DETAILED DESCRIPTION OF EMBODIMENTS
Overview
[0015] Traffic distribution can be implemented by individual
network elements such as a switch or router by making on-the-fly
decisions as to the network links via which to transmit packets
toward their destination.
[0016] Embodiments that are described herein provide improved
methods and systems for efficient balancing of traffic forwarded
for transmission via multiple network links.
[0017] In principle, a network element could distribute traffic
among multiple output ports by applying a hash function to certain
fields in the headers of packets to be transmitted, and directing
each packet to an output port selected based on the hash result.
Hash-based load balancing of this sort relies, however, on handling
a very large number of packet-flows. Moreover, a high-bandwidth
packet-flow may cause non-uniform traffic distribution that is
biased to its own output port. In the context of the present
disclosure, the term "packet-flow" or simply "flow" for brevity,
refers to a sequence of packets sent from a source to a destination
over the packet network.
[0018] Adaptive routing is a method according to which a network
element selects a different route or path to the destination among
multiple possible paths, e.g., in response to detecting congestion
or link failure. Since routing decisions depend on queues
occupancies that change dynamically, adaptive routing typically
suffers from convergence and stability issues.
[0019] In another load-balancing method, a network element
allocates multiple portions of the available bandwidth to multiple
respective flows. This approach typically requires storing large
amounts of state information. Moreover, such a load-balancing
method typically involves long convergence times in response to
changes that may occur in the traffic pattern. In yet another
load-balancing method, the network element fragments each packet to
small frames to be transmitted to the destination over multiple
paths. Breaking the packets to frames improves load-balancing
resolution, but the receiving end needs to re-assemble the frames
to recover the packets. This approach is costly to implement
because it requires large buffers. Moreover handling fragmentation
adds latency in processing the packets.
[0020] In the disclosed embodiments, a network element assigns a
group of multiple output ports for transmitting packets over
multiple respective network links. The output ports assigned to the
group are also referred to as "member ports" of that group. In the
context of the present disclosure, the term "network link" (or
simply "link" for brevity) refers to a physical point-to-point
connection between components in the network such as network
elements and network nodes. The network link provides mechanical
and electrical coupling between the ports connected to that network
link.
[0021] In some embodiments, the network element comprises a
forwarding module that receives packets destined to the group and
distributes the traffic among the member ports of the group. The
network element monitors multiple data-counts, each data-count
corresponding to a respective output port, and is indicative of a
respective data volume of the packets forwarded for transmission
via the respective output port. Alternatively, packet count can
also be used, but may be insufficiently accurate when the packets
differ in size. Based on the data-counts, the forwarding module
selects for a given packet a member port, and forwards the given
packet for transmission via the selected member port. The
forwarding module selects the member port in accordance with a
criterion that aims to distribute traffic evenly among the member
ports of the group. To balance the load, the forwarding module
determines the amount of data to be forwarded for transmission via
the selected member port before switching to a different member
port.
[0022] In an embodiment, the forwarding module assigns to the
member ports respective weights, and distributes traffic among the
member ports based on the assigned weights. The forwarding module
may select a member port of the group in any suitable order such
as, for example, a predefined cyclic order, or a random order.

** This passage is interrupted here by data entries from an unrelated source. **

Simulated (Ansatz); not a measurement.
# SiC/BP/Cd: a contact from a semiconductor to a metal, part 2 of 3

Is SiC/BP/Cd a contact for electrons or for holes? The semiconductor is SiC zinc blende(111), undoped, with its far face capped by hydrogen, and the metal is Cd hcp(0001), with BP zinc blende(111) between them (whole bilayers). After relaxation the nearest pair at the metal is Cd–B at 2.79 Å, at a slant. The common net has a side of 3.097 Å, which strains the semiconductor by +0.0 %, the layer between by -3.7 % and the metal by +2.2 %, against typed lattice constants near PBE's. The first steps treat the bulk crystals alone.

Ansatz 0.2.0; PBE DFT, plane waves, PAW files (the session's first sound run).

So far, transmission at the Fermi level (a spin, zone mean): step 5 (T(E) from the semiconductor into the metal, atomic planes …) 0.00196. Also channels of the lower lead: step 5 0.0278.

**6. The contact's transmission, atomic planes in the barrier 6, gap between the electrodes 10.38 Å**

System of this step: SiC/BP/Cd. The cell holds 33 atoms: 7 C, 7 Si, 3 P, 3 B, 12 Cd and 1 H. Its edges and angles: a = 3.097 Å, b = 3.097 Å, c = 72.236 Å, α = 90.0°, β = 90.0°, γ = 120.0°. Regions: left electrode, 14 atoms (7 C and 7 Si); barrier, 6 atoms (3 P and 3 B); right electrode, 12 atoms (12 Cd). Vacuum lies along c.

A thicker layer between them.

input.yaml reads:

[0023] In some embodiments, the member ports are coupled to network
links that may support different line-rates. In such embodiments,
the forwarding module distributes the traffic for transmission via
the member ports in accordance with the respective line-rates. In
some embodiments, the forwarding module supports different
selection rules for different traffic types or communication
protocols, such as RoCE, TPC, UDP and, in general, various L4
source or destination ports. In such embodiments, the forwarding
module selects the member port using the selection rule associated
with the traffic type of the packets destined to the group.
[0024] In some embodiment, the network element manages flow control
with other network elements. In these embodiments, the network
forwarding module selects the member port by checking whether the
member port is paused or slowed down by flow control signaling
imposed by a next-hop network element.
[0025] In the disclosed techniques, a network element evenly
distributes traffic over multiple network links at a packet
resolution, i.e., on an individual packet-by-packet basis, using
state information that occupies only a small storage space. The
distribution scheme employed is based mainly on counting the data
volume or throughput forwarded for transmission via each of the
multiple network links. As such, the distribution scheme is
efficient and flexible, and is not tied to specific packet-flows.
In addition, the disclosed techniques allow affordable network
scaling, and are free of convergence issues.
System Description
[0026] FIG. 1 is a block diagram that schematically illustrates a
network element 20 that supports load balancing, in accordance with
an embodiment that is described herein. Network element 20 may be a
building block in any suitable communication network such as, for
example, an InfiniBand (IB) switch fabric, or packet networks of
other sorts, such as Ethernet or Internet Protocol (IP) networks.
Alternatively, network element 20 may be comprised in a
communication network that operates in accordance with any other
suitable standard or protocol. Typically, multiple network elements
such as network element 20 interconnect to build the communication
network. The communication network to which network element belongs
may be used, for example, to connect among multiple computing nodes
or servers in a data center application.
[0027] Although in the description that follows we mainly refer to
a network switch or router, the disclosed techniques are applicable
to other suitable types of network elements such as, for example, a
bridge, gateway, or any other suitable type of network element.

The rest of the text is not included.